Config precedence is:

  1. ~/.pi/agent/pi-langfuse/config.json
  2. LANGFUSE_PUBLIC_KEY / LANGFUSE_SECRET_KEY
  3. LANGFUSE_BASE_URL or LANGFUSE_HOST
  4. Interactive /langfuse-setup in Pi UI when config is missing

Relevant implementation details:

  • src/config.ts loads saved config first, then env vars.
  • First-run setup is only attempted once per session via state.setupAttemptedThisSession.
  • Manual /langfuse-setup clears cached config and shuts down the runtime before reconfiguring.

Langfuse-Specific Notes

  • The runtime is created lazily in src/langfuse.ts.
  • OpenTelemetry export is the primary path.
  • If OTel accepts spans but the trace never becomes visible, the extension falls back to Langfuse REST ingestion.
  • Scores are sent separately through the Langfuse client; they are not part of the OTel span export path.
  • Root trace IO is mirrored from the root agent observation when setTraceIO() is available.
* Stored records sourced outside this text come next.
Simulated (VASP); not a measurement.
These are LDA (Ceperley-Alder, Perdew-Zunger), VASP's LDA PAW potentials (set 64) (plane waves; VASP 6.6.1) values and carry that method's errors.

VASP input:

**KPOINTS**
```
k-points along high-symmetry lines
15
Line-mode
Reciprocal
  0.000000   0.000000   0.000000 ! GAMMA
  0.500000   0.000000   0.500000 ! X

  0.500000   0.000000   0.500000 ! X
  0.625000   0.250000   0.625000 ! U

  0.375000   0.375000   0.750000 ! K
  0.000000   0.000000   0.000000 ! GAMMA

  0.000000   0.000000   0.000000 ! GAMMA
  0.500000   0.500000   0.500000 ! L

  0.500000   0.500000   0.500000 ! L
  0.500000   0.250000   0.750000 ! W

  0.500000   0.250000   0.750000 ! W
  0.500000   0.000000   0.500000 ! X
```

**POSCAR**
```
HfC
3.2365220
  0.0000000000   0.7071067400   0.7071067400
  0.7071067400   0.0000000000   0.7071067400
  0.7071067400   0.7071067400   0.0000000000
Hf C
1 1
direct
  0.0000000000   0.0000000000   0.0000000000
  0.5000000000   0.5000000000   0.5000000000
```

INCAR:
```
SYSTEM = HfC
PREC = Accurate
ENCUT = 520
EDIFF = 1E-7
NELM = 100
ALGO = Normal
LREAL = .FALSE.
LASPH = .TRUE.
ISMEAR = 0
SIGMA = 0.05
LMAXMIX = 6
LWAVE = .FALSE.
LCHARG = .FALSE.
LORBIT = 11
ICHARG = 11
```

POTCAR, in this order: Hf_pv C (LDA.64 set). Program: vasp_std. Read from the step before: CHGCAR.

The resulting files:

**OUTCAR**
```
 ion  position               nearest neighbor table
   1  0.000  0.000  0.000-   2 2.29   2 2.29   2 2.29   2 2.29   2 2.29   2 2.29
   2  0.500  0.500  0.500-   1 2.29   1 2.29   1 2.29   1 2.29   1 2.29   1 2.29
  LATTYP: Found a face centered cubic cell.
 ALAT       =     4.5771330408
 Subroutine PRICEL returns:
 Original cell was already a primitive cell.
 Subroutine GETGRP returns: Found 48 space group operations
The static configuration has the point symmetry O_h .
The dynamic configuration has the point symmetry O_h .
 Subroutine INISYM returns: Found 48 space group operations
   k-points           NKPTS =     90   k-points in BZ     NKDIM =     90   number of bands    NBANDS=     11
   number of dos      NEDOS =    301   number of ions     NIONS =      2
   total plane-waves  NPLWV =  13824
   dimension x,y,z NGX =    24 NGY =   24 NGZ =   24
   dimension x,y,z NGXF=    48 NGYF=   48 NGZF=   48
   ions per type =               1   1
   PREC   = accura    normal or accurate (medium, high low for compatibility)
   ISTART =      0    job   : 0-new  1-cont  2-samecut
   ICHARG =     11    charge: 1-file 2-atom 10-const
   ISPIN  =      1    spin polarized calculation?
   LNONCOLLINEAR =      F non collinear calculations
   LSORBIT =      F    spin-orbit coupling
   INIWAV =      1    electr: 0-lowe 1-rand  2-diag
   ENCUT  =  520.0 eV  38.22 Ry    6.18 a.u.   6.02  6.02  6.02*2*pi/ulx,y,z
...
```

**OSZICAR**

When editing Langfuse integration code, be careful with:

  • flush and shutdown ordering
  • trace visibility polling and fallback ingestion
  • observation parent/child nesting
  • score attribution to trace vs observation IDs

Change Guidance

When editing lifecycle code

  • Read index.ts and the affected handler together before making changes.
  • Keep fallback paths intact. Many branches exist because Pi events can arrive in different combinations.
  • If adding a new event hook, make sure it behaves correctly for multi-session execution.

When editing payload extraction

  • Add logic in src/utils.ts first, then consume it from handlers.
  • Favor tolerant extraction over strict schema assumptions because Pi/provider event payloads vary.
  • Keep truncation limits centralized in src/constants.ts.

When editing scores or metadata

  • Update both the computation path and any documentation that describes the score names.
  • Keep trace-level scores in finishAgentRun() and tool-level error scores in finishToolObservation() unless there is a clear reason to move them.

When editing tests

  • Keep tests focused on behavior that is easy to regress: session isolation, payload shaping, event-order safety, and truncation behavior.
  • Avoid broad snapshot-style tests for Langfuse payloads unless a specific regression justifies them.

Validation

Run these checks after substantive changes:

npm run typecheck
node --test test/*.test.ts

For integration-sensitive changes, also run Pi with the extension enabled and confirm in Langfuse that:

  • a trace is created for each prompt
  • the root agent observation contains prompt input and final output
  • generations and tool observations are nested correctly
  • tool errors are marked as ERROR
  • aggregate scores are attached to the trace

Common Pitfalls

  • Breaking session scoping by storing new mutable state outside src/state.ts.
  • Ending observations twice or forgetting to mark them as ended.
  • Losing fallback generation coverage when no normal provider lifecycle completes.
  • Adding large raw payloads directly to metadata or output fields.
  • Forgetting that self-hosted Langfuse may require the REST fallback path.
  • Documenting behavior in AGENTS.md or README.md that no longer matches the actual handlers.

Useful References

  • README.md: package usage, installation, configuration, and trace model.
  • AGENTS_CN.md: Chinese version of the repo guide.
  • .agents/skills/langfuse/SKILL.md: local Langfuse skill entry.
  • .agents/skills/langfuse/references/: Langfuse CLI, instrumentation, migration, and troubleshooting notes.